The ROAD++ Challenge: Event Detection for Situation Awareness in Autonomous Driving
Task and Challenges
We propose to organise the following 2 Challenges, making use of both ROAD and the new ROAD-Waymo datasets:
T1. Spatiotemporal agent detection: the output is in the form of ’agent tubes’ collecting the bounding boxes associated with an active road agent in consecutive frames (in an object tube formulation).
T2. Spatiotemporal road event detection: by road event we mean the triplet (Agent, Action, Location). Each road event is once again represented as a tube of frame-level detections. As the autonomous vehicle’s decisions make use of all three types of information provided by ROAD++, this task is very significant for autonomous driving applications.
Each Task thus consists in regressing whole series (‘tubes’) of temporally-linked bounding boxes associated with relevant instances, together with their class label(s).
* Challenge participants have 798 videos at their disposal for training and validation. The remaining 202 videos are to be used to test the final performance of their model. This will apply to all three Tasks.
Baseline
Inspired by the success of recent 3D CNN architectures for video recognition and of feature-pyramid networks (FPN) with focal loss, we propose a simple yet effective 3D feature pyramid network with focal loss as a baseline method for ROAD++’s detection tasks (3D-RetinaNet).
The code is publicly available on GitHub:
Important dates
Registration
To register in the challenge you may directly go to the challenge platform eval.ai: https://eval.ai/web/challenges/challenge-page/2043/overview
Dataset
You can download the dataset from https://github.com/salmank255/Road-waymo-dataset
The detail of the dataset can be found at https://github.com/salmank255/Road-waymo-dataset.
Evaluation
Performance will be calculated at video-level, for the following tasks:
Agent detection
Road event detection
Performance in each task is measured by video mean average precision (video-mAP), with an Intersection over Union (IoU) detection threshold set to 0.1, 0.2 and 0.5 (signifying a 10%, 20% and 50% overlap between predicted and true bounding box within each tube), because of the challenging nature of the data. The final performance of each task will be determined by the equally-weighted average of the performances at the three thresholds. Each Task thus consists in regressing whole series (‘tubes’) of temporally-linked bounding boxes associated with relevant instances, together with their class label(s).

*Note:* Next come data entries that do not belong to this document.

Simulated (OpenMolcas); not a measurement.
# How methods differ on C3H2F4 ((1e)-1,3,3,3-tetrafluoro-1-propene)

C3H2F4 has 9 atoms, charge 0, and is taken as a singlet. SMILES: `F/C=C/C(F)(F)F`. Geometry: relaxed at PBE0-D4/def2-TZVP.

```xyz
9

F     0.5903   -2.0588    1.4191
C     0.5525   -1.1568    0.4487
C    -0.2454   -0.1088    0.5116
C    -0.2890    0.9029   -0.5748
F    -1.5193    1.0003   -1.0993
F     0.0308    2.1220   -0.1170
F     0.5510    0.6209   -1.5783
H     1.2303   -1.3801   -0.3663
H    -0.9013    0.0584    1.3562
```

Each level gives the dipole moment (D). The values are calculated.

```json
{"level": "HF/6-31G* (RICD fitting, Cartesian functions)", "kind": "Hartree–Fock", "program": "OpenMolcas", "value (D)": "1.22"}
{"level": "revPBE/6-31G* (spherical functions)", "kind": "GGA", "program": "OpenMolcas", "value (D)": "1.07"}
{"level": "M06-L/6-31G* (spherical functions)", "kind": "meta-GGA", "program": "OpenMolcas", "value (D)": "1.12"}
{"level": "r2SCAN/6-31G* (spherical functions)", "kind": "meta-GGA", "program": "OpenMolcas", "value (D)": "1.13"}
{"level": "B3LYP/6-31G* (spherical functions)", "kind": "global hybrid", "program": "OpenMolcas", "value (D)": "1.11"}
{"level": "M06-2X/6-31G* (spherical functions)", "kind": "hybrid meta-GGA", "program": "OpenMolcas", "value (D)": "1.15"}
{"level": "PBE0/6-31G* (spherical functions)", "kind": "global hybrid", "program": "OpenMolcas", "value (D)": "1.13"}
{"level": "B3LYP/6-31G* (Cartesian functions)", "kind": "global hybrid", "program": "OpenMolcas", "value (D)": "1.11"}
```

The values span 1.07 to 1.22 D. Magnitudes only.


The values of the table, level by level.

The evaluation will focus on the video (tube) level only, to stress our focus on understanding scenes which are dynamically evolving in an incremental fashion. When calculating the video mean average precision (video-mAP) we set the spatio-temporal Intersection over Union (IoU) detection threshold to 0.1, 0.2 and 0.5, as information on how predicted tubes align spatio-temporally with ground-truth tubes is available. The final performance on each task will be determined by the average of the performances at the three thresholds.